Irish price and cost competitiveness has been eroded by the twin forces of excessive domestic inflation and the appreciation of the euro against the dollar and sterling. The level of Irish consumer prices is now 20 per cent higher than the euro-area average. Since 2000, Irish inflation has been half as high again as the rate of price increases in the EU15 (the EU states prior to the accession of 10 new members in 2004). And higher prices are mirrored in higher business costs in Ireland.

The NCC says: "Ireland's relative labour cost competitiveness has deteriorated significantly since 2000." It points out that projected pay increases in Ireland this year will outstrip the rate of pay growth in all other EU15 countries except the UK and Greece. However, cost competitiveness problems are not confined to pay trends.

Competitiveness is being compromised by non-pay costs in many areas. Property purchase and rental costs; the costs of Government-administered services; utility costs, from electricity to waste disposal; and the costs of professional services, notably accountancy, legal services and information technology, are all making it more difficult for Irish firms to win new business on internationally traded markets.

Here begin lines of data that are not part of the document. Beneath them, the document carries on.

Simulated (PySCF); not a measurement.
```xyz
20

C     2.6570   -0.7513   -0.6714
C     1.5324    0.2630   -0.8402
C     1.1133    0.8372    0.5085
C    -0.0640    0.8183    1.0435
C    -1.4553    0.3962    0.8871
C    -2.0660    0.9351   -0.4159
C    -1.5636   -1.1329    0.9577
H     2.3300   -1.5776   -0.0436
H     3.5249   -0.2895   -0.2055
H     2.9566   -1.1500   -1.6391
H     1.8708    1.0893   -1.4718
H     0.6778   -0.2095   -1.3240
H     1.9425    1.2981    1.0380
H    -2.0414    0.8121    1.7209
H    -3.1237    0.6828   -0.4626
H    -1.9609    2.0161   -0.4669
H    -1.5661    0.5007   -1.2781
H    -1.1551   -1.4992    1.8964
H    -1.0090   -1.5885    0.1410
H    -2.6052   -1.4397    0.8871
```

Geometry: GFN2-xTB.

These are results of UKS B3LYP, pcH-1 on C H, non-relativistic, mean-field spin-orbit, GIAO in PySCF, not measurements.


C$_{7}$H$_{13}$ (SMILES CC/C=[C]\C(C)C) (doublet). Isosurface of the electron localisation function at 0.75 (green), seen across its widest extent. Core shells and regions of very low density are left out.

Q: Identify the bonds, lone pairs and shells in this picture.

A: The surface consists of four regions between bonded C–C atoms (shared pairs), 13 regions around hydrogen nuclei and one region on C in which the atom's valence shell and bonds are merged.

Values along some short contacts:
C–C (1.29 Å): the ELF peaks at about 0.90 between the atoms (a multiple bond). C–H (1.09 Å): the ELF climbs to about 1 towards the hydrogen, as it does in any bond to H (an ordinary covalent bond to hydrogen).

In the sphere of productivity growth, Ireland has lost its place as an international frontrunner and now lags the field. Between 2003 and 2006, annual productivity growth in Ireland averaged 1.4 per cent compared to an annual average of 1.7 per cent for the 28 members of the Organisation for Economic Co-Operation and Development. The pace of productivity growth in the modern multinational industry segment has slowed, while many non-traded services sectors continue to perform poorly in productivity terms.

To meet the competitive challenge and to address the productivity problem, the NCC produces an array of sensible, if sometimes insufficiently specific, policy recommendations.

But the principal difficulty resides not in the range or quality of the recommendations. Instead, it lies in the political will to implement them in the face of stern opposition from sectional interests.